December 19, 2009 01:19 PM Filed in: Probability and Statistics
The Black Swan
The Impact of the Highly Improbable
by Nassim Nicholas Taleb
When in high school I first learned about the Gaussian distribution and its discrete relatives, the binomial and the Poisson distributions, I wanted to solve all the exercises at the back of the book that week. The one question that remained unanswered at the back of my head was why so many natural phenomena follow the Gaussian distribution. Later in life I learned that they don’t really. It is an approximation for most phenomena but it is mathematically very convenient.

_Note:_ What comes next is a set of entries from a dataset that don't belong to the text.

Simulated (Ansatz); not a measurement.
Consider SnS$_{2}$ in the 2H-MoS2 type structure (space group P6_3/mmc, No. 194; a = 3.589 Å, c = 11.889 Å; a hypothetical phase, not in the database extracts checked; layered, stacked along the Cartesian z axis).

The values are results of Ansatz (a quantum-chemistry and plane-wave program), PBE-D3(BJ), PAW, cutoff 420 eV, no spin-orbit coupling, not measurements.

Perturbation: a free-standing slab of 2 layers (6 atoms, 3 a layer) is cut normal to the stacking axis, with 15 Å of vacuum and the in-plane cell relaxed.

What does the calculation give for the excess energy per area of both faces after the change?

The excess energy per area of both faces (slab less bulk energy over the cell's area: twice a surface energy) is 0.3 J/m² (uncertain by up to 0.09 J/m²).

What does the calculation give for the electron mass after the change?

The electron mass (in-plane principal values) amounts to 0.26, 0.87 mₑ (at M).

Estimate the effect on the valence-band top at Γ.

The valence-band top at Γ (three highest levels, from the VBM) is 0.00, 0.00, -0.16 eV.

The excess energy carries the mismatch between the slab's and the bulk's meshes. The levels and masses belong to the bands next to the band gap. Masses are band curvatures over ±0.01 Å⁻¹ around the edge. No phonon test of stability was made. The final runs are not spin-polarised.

This book discusses the fact that the Gaussian distribution is invalid for most phenomenon, and more importantly, it discusses and describes the impact of not realizing this invalidity. Some of the themes include discussions of the “winner-take-all” phenomenon, the effects of randomness, the concept of scalability (fractals vs. fat-tail distribution), and instabilities of certain phenomenon when information travels quickly. Taleb discusses in great detail why people have not been able to predict the future (e.g. in trading and risk management) and the fallacies of this inability—in other words, we could do a better job of prediction if we had the right theory or the right assumptions.
These are important ideas for people to understand in the modern world. Taleb’s exposition helps change the way we look at the world.
May 15, 2008 10:00 PM Filed in: History
No Ordinary Time
Franklin and Eleanor Roosevelt / The Home Front in World War II
by Doris Kearns Goodwin
This book is an absolute pleasure to read. When I started reading it, I could not put it down until I finished. Goodwin clearly has done her homework. It gives a very good insight into FDR the person. It is also interesting to get a glimpse of the relationship that FDR has with Eleanor, with his daughter, with his cabinet and with Churchill.